On January 12, 2024, the U.S. Department of Justice (DOJ) announced that it will seek a death sentence for Payton Gendron, the then-18-year-old who killed 10 Black people at a Tops supermarket in Buffalo, New York in 2022. This is the first capital case authorized by Attorney General Merrick Garland and the Biden Administration’s DOJ. The announcement came twenty months after the mass shooting and eleven months after Mr. Gendron pled guilty to state first degree murder charges and was sentenced to multiple sentences of life without parole. Although New York does not have the death penalty, the federal government has jurisdiction to seek the death penalty in any state in the country if there is a federal interest and alleged violations of federal statutes.

The federal charges against Mr. Gendron include hate crimes, similar to the charges brought against Robert Bowers after he shot and killed eleven worshippers at the Pittsburgh Tree of Life Synagogue in 2018. Mr. Bowers was also charged federally and received a death sentence in July 2023. Mr. Bowers and Sayfullo Saipov, for whom the DOJ also sought but failed to secure a death sentence, were initially charged under the Trump administration and Attorney General Bill Barr.

Mr. Gendron was just 18 years old when he posted on social media about his intentions to kill Black people and then traveled to Buffalo armed with a semiautomatic rifle. Family members of the victims have not been unified about whether the DOJ should seek a death sentence. Last summer, a number of wrongful death civil lawsuits were filed by family members and witnesses to the shooting against social media companies Meta, Google, and YouTube, alleging that Mr. Gendron was radicalized online by white supremacists who encouraged racial hatred and violence.

Mr. Gendron’s young age will be an important factor at trial. On January 11, 2024, the Massachusetts Supreme Judicial Court held that late-adolescents aged 18, 19 and 20 were more like juveniles than adults because of their undeveloped brains, and therefore less criminally culpable than older adults. For that reason, the Court held that no one younger than 21 years old could face the state’s most severe criminal sentence, which is life without the possibility of parole. This ruling echoes other state courts that have been similarly persuaded by brains scans and other scientific evidence that confirms the lesser culpability of late-adolescents. The United States Supreme Court held in 2005 that juveniles under the age of 18 were not eligible for the death penalty for similar reasons, but more sophisticated scientific developments in recent years have demonstrated that the same science relied upon by the U.S. Supreme Court also applies to 18, 19 and 20 year-olds.

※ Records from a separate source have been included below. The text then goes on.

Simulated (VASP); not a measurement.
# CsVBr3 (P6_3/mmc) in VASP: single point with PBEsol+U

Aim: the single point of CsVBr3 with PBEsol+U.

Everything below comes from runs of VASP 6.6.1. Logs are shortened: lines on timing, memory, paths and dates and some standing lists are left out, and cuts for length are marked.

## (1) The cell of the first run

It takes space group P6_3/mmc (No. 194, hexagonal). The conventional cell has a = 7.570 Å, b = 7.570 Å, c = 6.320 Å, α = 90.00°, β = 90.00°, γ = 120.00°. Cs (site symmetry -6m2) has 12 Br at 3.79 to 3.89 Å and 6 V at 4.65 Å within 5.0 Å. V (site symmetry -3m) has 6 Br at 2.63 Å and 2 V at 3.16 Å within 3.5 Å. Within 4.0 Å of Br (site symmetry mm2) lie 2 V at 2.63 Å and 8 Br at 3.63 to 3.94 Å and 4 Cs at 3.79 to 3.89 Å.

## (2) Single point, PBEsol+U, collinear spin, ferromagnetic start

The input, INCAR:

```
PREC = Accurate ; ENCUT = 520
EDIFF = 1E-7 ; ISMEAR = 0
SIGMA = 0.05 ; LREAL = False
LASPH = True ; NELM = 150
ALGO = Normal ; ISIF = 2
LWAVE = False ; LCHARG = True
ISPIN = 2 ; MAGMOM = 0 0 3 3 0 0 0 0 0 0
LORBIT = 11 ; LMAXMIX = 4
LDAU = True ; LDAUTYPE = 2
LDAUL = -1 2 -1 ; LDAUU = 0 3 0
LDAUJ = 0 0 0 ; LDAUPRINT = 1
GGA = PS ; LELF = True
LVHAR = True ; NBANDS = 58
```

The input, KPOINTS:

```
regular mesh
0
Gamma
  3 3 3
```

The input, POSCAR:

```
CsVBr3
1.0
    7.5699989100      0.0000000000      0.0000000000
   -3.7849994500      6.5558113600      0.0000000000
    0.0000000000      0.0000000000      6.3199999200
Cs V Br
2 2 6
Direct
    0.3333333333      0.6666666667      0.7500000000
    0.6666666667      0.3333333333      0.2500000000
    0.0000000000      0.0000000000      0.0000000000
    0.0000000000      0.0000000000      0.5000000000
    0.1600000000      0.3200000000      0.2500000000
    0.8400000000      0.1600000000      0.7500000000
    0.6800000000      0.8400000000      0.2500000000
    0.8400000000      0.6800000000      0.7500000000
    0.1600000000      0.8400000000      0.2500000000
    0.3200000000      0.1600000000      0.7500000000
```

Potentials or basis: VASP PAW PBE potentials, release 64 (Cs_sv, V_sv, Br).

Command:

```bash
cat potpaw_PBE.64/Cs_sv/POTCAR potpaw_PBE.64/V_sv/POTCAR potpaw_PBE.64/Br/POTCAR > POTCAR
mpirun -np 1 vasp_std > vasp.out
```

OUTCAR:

At his state sentencing hearing, Mr. Gendron expressed remorse for his actions and apologized to the victims’ families. He also offered to plead guilty to the federal charges in exchange for a life sentence without the possibility of parole, but the DOJ rejected this offer. Federal capital trials typically take many weeks and cost taxpayers millions of dollars in prosecution, defense, security, and court costs. Automatic appeals will follow any conviction and death sentence and typically last many years or even decades before conclusion.